Sort categorical x-axis in a seaborn plot

11.3k Views Asked by At

I am trying to plot the top 30 percent values in a data frame using a seaborn scatter plot as shown below.

enter image description here

The reproducible code for the same plot:

import seaborn as sns

df = sns.load_dataset('iris')

#function to return top 30 percent values in a dataframe.
def extract_top(df):
    n = int(0.3*len(df))
    top = df.sort_values('sepal_length', ascending = False).head(n)

    return top

#storing the top values
top = extract_top(df)

#plotting
sns.scatterplot(data = top,
                x='species', y='sepal_length', 
                color = 'black',
                s = 100,
                marker = 'x',)

Here, I want sort the x-axis in order = ['virginica','setosa','versicolor']. When I tried to use order as one of the parameter in sns.scatterplot(), it returned an error AttributeError: 'PathCollection' object has no property 'order'. What is the right way to do it?

Please note: In the dataframe, setosa is also a category in species, however, in the top 30% values non of its value is falling. Hence, that label is not shown in the example output from the reproducible code at the top. But I want even that label in the x-axis as well in the given order as shown below:

enter image description here

3

There are 3 best solutions below

2
On BEST ANSWER

scatterplot() is not the correct tool for the job. Since you have a categorical axis you want to use stripplot() and not scatterplot(). See the difference between relational and categorical plots here https://seaborn.pydata.org/api.html

sns.stripplot(data = top,
              x='species', y='sepal_length', 
              order = ['virginica','setosa','versicolor'],
              color = 'black', jitter=False)
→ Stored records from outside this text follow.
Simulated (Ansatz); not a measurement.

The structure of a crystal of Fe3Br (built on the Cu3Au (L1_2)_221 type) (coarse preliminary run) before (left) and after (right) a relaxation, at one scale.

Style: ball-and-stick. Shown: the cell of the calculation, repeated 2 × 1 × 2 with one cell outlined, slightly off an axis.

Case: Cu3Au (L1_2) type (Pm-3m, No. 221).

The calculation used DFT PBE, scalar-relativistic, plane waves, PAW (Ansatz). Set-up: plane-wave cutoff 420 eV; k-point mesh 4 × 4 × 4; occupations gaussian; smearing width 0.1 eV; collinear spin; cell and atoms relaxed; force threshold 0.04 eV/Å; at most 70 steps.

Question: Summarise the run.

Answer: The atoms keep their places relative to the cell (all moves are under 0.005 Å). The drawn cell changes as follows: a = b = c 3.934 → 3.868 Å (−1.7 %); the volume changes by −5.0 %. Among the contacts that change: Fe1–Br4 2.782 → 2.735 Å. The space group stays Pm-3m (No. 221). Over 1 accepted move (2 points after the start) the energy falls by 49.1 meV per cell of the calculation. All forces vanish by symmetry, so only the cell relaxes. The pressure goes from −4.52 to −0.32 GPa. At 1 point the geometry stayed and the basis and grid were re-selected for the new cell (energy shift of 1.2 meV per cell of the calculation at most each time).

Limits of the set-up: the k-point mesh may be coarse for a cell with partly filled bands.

enter image description here

0
On

For those wanting to make use of the extra arguments available in sns.scatterplot over sns.strpplot (size and style mappings for variables), it's possible to set the order of the x axis simply by sorting the dataframe before passing it to seaborn. The following will sort alphabetically.

df.sort_values(feature)
4
On

This means sns.scatterplot() does not take order as one of its args. For species setosa, you can use alpha to hide the scatter points while keep the ticks.

import seaborn as sns

df = sns.load_dataset('iris')

#function to return top 30 percent values in a dataframe.
def extract_top(df):
    n = int(0.3*len(df))
    top = df.sort_values('sepal_length', ascending = False).head(n)

    return top

#storing the top values
top = extract_top(df)
top.append(top.iloc[0,:])
top.iloc[-1,-1] = 'setosa'
order = ['virginica','setosa','versicolor']

#plotting
for species in order:
    alpha = 1 if species != 'setosa' else 0
    sns.scatterplot(x="species", y="sepal_length",
                    data=top[top['species']==species],
                    alpha=alpha,
                    marker='x',color='k')

the output is

output